US Regulator Finds Nine Major Banks Improperly Restricted Crypto Firms
An investigation reveals major financial institutions may have “debanked” digital asset companies for inappropriate reasons, contradicting official claims.
A U.S. regulator has identified nine major banks that used inappropriate justifications to deny services to cryptocurrency companies. This finding from the Office of the Comptroller of the Currency (OCC) clashes with recent statements from institutions like JPMorgan, which have maintained that account closures were based on standard risk assessments, not a bias against the crypto industry.
Banks Point to Legal Obligations
Regulators and banks consistently deny any coordinated campaign to cut off the crypto sector’s access to financial services. They argue that these decisions are driven by strict anti-money-laundering (AML) obligations. Federal law mandates that banks monitor and report suspicious transactions, with significant penalties for non-compliance.
Industry Tensions Escalate
The controversy has been fueled by high-profile incidents, leading to renewed allegations of a modern-day “Operation Chokepoint” targeting the industry. Last month, Strike CEO Jack Mallers reported that JPMorgan had abruptly closed his accounts, citing only vague “concerning activity.”

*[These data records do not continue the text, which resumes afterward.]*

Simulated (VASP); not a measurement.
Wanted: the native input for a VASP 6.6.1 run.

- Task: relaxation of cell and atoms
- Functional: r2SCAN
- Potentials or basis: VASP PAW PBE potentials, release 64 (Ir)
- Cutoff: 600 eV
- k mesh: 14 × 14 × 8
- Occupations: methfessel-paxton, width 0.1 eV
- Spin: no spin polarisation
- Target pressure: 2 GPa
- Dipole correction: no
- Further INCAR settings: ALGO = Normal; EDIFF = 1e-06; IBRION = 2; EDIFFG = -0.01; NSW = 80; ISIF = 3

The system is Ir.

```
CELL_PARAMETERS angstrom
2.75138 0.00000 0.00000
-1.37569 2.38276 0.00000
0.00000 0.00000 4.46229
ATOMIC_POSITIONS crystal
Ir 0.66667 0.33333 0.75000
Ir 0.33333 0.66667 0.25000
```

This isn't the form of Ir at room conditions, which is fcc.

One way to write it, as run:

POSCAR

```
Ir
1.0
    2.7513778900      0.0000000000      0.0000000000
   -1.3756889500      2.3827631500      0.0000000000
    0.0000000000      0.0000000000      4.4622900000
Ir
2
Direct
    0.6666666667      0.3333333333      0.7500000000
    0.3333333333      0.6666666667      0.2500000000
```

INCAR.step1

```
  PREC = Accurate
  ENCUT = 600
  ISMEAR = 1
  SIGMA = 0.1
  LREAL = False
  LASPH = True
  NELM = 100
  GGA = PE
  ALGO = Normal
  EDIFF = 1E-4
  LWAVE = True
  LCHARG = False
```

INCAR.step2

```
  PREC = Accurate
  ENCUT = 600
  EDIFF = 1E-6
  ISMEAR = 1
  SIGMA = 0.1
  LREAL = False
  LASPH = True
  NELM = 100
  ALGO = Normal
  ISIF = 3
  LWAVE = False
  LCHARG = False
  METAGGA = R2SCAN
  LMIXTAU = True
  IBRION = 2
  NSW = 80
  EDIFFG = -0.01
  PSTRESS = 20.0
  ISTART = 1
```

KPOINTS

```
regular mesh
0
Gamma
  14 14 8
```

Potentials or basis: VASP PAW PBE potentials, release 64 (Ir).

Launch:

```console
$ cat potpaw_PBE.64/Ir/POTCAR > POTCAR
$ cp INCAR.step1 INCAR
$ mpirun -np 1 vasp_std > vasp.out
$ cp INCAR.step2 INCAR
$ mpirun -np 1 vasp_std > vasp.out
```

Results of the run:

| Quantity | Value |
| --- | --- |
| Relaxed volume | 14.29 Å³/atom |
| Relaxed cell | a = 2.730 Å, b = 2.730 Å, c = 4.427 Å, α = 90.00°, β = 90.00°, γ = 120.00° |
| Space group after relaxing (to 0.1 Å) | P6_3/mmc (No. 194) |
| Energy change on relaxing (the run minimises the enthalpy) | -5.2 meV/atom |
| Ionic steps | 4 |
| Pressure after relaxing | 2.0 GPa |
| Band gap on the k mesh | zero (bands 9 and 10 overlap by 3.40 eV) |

The issue extends beyond individual accounts. Crypto-focused Custodia Bank was denied a Federal Reserve master account after regulators allegedly deemed the digital asset sector inherently unsafe. Former U.S. Solicitor General Donald Verrilli has argued this point in court filings, and several former officials have filed briefs supporting the claim. The case, which is still on appeal, could gain new importance following a recent Supreme Court opinion that curbs deference to federal agencies’ legal interpretations.